Submitted by Jeffrey Snider – Alhambra Investment Partners
The overnight rate in offshore renminbi liquidity surged over 4% today, the fifth such notable heave in this half of 2015. The rate had been under 2% for the six trading days before and including Friday, but overnight CNH HIBOR jumped from 1.7325% to 4.4525% over the weekend. The one-week maturity similarly spiked, moving from 2.796% at the end of last week to 4.3705% to start this one. Even the 3-month CNH rate, which is typically far, far more stable, increased by more than 60 bps to 4.257%.
Such dramatic moves have become more commonplace in Hong Kong trading of late, coinciding with the obvious travails of eurodollar function especially going back to the start of Q3 (July 6). In more recent weeks, there had been an acute correlation between offshore CNH liquidity and the “price” of “dollar” liquidity in China, as represented by the CNY/USD exchange rate. The PBOC had been involved in pushing that rate upward especially at the end of October after its rate cuts and reserve “release”, but the Chinese central bank has clearly relented on that count. After increasing the country’s official “middle rate” exchange (where the RMB band is anchored), the PBOC has allowed the middle rate to decline for nine straight days including today.
It is, however, interesting to note that the quoted CNY/USD exchange was up in trading this morning when the CNH “fix” was calculated. It might suggest private market function as opposed to strictly artificial imposition by the PBOC’s middle rate, but for whatever case the offshore “tightening” was pronounced – a fact that we can appreciate at least separately from the view of ongoing surliness in UST bills.
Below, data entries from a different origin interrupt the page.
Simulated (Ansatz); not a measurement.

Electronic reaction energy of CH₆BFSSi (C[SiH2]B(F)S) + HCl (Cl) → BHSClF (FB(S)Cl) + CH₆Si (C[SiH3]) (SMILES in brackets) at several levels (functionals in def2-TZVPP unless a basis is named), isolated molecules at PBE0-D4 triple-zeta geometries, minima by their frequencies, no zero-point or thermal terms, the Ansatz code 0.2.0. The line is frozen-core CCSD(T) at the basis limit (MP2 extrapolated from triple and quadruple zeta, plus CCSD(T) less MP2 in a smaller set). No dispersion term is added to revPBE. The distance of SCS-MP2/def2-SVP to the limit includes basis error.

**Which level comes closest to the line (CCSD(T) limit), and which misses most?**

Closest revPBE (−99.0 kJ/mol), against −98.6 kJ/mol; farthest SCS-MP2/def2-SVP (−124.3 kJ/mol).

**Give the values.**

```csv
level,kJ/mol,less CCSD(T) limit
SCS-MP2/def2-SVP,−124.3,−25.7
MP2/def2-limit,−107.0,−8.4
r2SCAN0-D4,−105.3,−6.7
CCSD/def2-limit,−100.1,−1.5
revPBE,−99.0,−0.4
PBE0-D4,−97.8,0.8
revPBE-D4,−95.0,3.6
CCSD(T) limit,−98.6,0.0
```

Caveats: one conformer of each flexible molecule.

As O/N SHIBOR continues to be pinned (pegged) around 1.785%, the exact nature of “dollar” views from China and Hong Kong will be difficult and analysis truly suspect. I think it at least sets up an interesting experiment for the rest of the week, particularly in how the PBOC reacts with its middle rate fixing for tomorrow’s trading: do they continue to allow the band to trade downward (“devaluation”) slightly or will there be a heightened response to the offshore conditions of today?
With the “dollar” in general in disarray anyway this Asian “dollar” reaction might be just that; given how we have come to expect at least PBOC participation as a catalyst it is somewhat notable as a contrary indication, so it is open to interpretation as to whether “something” might have changed. Of course, it is dangerous to make too much of one day’s trading, as well as further unknowns about what the PBOC is surely doing hidden elsewhere, but the potential for flipping around cause and effect might (over-emphasize “might”) be a reproduction of the last quarter, too. In other words, if I were to generalize what has transpired since early July, it would be the eurodollar upset pushing the Asian “dollar” and then the PBOC’s RMB liquidity to a breaking point, thereby shifting “causation” toward the PBOC’s mis-drawn efforts at dealing with that “dollar” imbalance.
With the arrival of China’s Golden Week at the start of October, it seems as if that chain or relationship might have been somewhat altered, with the eurodollar taking back the marginal setting (particularly after October 15). With UST bill rates conspicuously high (and LIBOR) again in the last part of October and especially into November, it recalls that early August dynamic.